Many parents who cloth diaper choose to use disposables at night. Night diapering in cloth can seem scary at first, but once you find the right diaper for your child, you’ll much prefer using cloth full-time.
One of the biggest reasons that parents forgo cloth at night is absorbency. Some children are heavy wetters, especially at night when they may be in a diaper for up to 12 hours. I’m a mom to two heavy wetters. Even during the day when they are being changed every two hours, we can never get by with just one insert. I have also never been able to use any AIO without a doubler. Yet I have managed to successfully use cloth at night, even after my babies turned into toddlers, and a preschooler who isn’t night potty trained.
I have two words that will make night diapering easier – hemp and bamboo. These two fabrics are like super absorbers in my opinion. Microfiber AIO leaking? Add a hemp or bamboo doubler. Microfiber night diaper leaking? Switch to hemp or bamboo! Sloomb makes some of the most popular night-time options out there. Their overnight bamboo fleece fitteds offer super soft organic bamboo fleece and all natural cotton fleece for maximum leak protection. There are several other natural options on the market that offer hemp or bamboo as well. Or, you could do what I did and make your own hemp fleece fitteds WITH a stay dry liner.
Fleece & Wool
Since many of the best night options(most absorbent) are fitted diapers, they require a cover. While PUL covers can work for many, some babies and toddlers need something a little more breathable at night. This is where fleece and wool diaper covers come to the rescue. We solely used fleece diaper covers for well over a year into our cloth diapering journey. We used fitteds full-time then so that’s saying a lot. You can see some of the patterns I’ve used to make our fleece covers, shorties, and longies in this post. I promise they are really easy to make.

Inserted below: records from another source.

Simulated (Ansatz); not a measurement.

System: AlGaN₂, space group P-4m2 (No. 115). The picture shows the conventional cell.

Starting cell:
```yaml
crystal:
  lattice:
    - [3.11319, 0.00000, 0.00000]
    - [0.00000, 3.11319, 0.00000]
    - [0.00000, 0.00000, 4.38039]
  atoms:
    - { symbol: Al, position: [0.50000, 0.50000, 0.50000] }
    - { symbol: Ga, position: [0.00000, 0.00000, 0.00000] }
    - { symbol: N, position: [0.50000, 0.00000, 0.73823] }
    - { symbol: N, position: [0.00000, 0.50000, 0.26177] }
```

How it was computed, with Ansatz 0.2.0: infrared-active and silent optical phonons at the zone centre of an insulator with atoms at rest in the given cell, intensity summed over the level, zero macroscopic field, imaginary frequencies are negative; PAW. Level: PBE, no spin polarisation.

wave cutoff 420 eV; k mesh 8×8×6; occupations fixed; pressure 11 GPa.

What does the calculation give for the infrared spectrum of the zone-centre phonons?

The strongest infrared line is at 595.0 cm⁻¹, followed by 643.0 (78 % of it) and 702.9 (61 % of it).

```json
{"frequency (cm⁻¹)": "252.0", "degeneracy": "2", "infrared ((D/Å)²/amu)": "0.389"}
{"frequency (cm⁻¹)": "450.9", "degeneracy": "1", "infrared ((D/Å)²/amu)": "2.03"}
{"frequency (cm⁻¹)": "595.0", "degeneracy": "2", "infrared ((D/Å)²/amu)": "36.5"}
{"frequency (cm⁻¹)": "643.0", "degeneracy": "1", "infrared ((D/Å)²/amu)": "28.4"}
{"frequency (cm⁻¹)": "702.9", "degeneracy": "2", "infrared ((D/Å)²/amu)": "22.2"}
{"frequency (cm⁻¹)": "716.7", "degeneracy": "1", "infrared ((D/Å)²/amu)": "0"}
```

If you prefer to buy fleece and wool covers instead of sewing them, I have to mention Sloomb again. These guys really have their night diapering down. Sloomb offers covers, shorties, and longies all designed to keep your baby’s bottom covered and dry.
Fleece and wool offer water-repellent properties and work by wicking moisture away from your baby’s bottom/diaper. You may notice a cool feeling around the diaper area where the moisture has evaporated in the morning. Fleece and wool are more prone to compression leaks than PUL or TPU, but this usually isn’t as big of a concern at night as it would be during the day.
In 2.5 years of night cloth diapering, I have only woken up to find one of my children soaked through a handful of times. More than one of those occasions was because a sleepy parent didn’t have the diaper fully covered or properly fastened.
Ahhh, probably the second biggest deterrent to night cloth diapering. The dreaded ammonia smell. It happens to many of us. It’s happened to me. Pee stinks. Pee that sits in a diaper overnight really stinks. The bigger your baby gets, the more it stinks. It is NORMAL for your night diapers to stink when you take them off your baby. What isn’t normal is an ammonia odor so strong it burns your nose or even permeates the whole room. How do you keep your night diapers from getting ammonia buildup?
First, no matter what type of diaper or material you use at night, rinse those babies THOROUGHLY in the morning. Maybe even fill the sink or a bucket and let them soak in plain water for a couple of hours before you throw them into your diaper pail. Rinsing them out and getting as much of the pee out of the diaper as possible can go a long way in preventing ammonia buildup. Another helpful factor is to have several night diapers. The more you have, the more in rotation they are. If you are using the same two night diapers over and over and over, they’re taking a lot of abuse. If you rotate several, they’re not exposed to as much urine so they’re not as likely to get ammonia buildup.
I’ve found that microfiber gets far stinkier and is much more prone to ammonia buildup than natural fibers. Switching to natural fiber inserts can play a big part in keeping ammonia woes at bay. Hemp, bamboo, and cotton can be big night diaper savior’s in this area too.
While we’re talking about materials and their stink factor, I find that hemp can get a little stinkier than bamboo and cotton.
If you’re using fitteds for night-time use, those with petal style inserts do better than those with all the absorbency sewn in when it comes to getting clean and keeping ammonia at bay.
Fitteds get stinky faster than flat diapers. If you can get by with using flat diapers at night, I would highly recommend it. Because flats are one layer that is folded, they are easily unfolded and cleaned in the washer. There are no layers for ammonia to get trapped in. Plain birdseye cotton flats are my favorite. They’re just so easy to wash. While one flat likely won’t get your child through the night, I have successfully used two flats with a thin hemp or bamboo doubler inside a flip with NO LEAKS. That’s right, not even wool or fleece, just plain ol’ PUL. Was it a bit bulky, yes, but most night diapers are.
One of the best parts about using cloth at night is watching my babies run around with their big fluffy butts before bed. Night diapers can sometimes be bulky, but it really makes for adorable little cloth bottoms.
Have you made the switch to night-time cloth yet? Give it a try, I’m sure you’ll love it.